MyGate FY2025: Revenue ₹173 Cr (+80%), Net Worth ₹140 Cr | Society Super-App Accelerates
MyGate revenue, PAT, debt and cash flow — from the Annual Filings FY2025 Standalone (Vivish Technologies Private Limited).
| Metric | Reported(Narrative) | Economic Reality |
|---|---|---|
| Revenue from Operations FY2025 | ₹173.40 Cr | +80% from FY2024's ₹96.21 Cr |
| Revenue from Operations FY2024 | ₹96.21 Cr | +35% from FY2023 |
| Net Loss FY2024 | ₹39.75 Cr | down from ₹227.13 Cr in FY2023 |
| Net Loss FY2023 | ₹227.13 Cr | includes ESOP and CCPS valuation charges |
| Net Worth FY2025 | ₹140.32 Cr | per MGT-7 annual return (January 2026) |
| Total Expenses FY2024 | ₹148.90 Cr | vs ₹96.21 Cr revenue; ₹12.94 Cr other income bridged part of gap |
| FY2025 Net Loss | Not disclosed | XBRL detailed statements not in accessible filing PDF |
The Loss Was Not Real. The Growth Might Be.
MyGate's ₹227.13 Cr loss in FY2023 is the number that circulates when the company is discussed skeptically. It is technically accurate and almost entirely misleading.
The actual operating loss in FY2023, after stripping out ESOP and CCPS valuation charges (non-cash accounting entries required under Ind AS for VC-funded companies), was a fraction of that headline figure. By FY2024, with those charges normalised, the total loss was ₹39.75 Cr on ₹96.21 Cr revenue. A real loss, at a real scale, improving at a real rate.
Then FY2025 arrived. Revenue: ₹173.40 Cr. Growth rate: 80%. After a year of 35% growth.

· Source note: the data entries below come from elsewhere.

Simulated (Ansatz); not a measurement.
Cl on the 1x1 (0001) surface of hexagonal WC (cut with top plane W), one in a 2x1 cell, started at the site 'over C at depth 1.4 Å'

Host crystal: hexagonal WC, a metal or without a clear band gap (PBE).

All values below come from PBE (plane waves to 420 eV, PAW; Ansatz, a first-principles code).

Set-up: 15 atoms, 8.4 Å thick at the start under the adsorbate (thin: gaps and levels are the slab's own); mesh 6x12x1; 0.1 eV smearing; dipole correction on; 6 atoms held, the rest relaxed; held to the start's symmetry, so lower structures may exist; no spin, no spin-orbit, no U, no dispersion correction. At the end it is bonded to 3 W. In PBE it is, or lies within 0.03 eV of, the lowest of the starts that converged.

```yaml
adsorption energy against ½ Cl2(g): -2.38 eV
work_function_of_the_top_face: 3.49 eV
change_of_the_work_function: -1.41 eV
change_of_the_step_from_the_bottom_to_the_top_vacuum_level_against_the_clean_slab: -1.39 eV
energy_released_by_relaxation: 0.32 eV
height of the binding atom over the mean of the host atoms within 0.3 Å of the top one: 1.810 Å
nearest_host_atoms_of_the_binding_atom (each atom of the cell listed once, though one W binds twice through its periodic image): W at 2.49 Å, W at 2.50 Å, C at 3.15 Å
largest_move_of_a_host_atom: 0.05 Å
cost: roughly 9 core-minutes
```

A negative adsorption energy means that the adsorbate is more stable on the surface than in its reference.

Revenue growth accelerated. That combination (shrinking losses + accelerating growth) is rare enough in Indian SaaS that it warrants taking seriously. Most companies in this category either grow or improve margins. MyGate appears to be doing both, though the FY2025 loss number is not yet extractable from available filings.
The core insight
MyGate's ₹227 Cr accounting loss in FY2023 was not the business losing money at that rate. Understanding the difference is the entire analysis.
Revenue FY2025
₹173.40 Cr
Revenue FY2024
₹96.21 Cr
Loss FY2024
₹39.75 Cr
Net Worth FY2025
₹140.32 Cr
The FY2023 Loss: What the Number Really Was
₹227.13 Cr loss in FY2023 is the figure that appears in filings. It is accurate under Ind AS accounting but requires a footnote.
Indian startups that issue ESOPs (employee stock options) and CCPS (Compulsorily Convertible Preference Shares, common in VC-funded companies) must recognise the fair value of those instruments as an expense in the P&L, even though no cash changes hands. When a company raises a funding round that implies a significantly higher valuation, the revaluation of existing CCPS creates an accounting charge that flows through the income statement.
MyGate's FY2023 loss of ₹227.13 Cr was the product of this accounting reality. The FY2024 directors' report is explicit: "costs excluding ESOP and CCPS valuation reduced by 14%" year-on-year. The operational loss trajectory was far more contained than the headline figure suggested.
FY2024 loss of ₹39.75 Cr is cleaner. It reflects actual cash and near-cash expenses: salaries, infrastructure, customer acquisition, and operational overhead.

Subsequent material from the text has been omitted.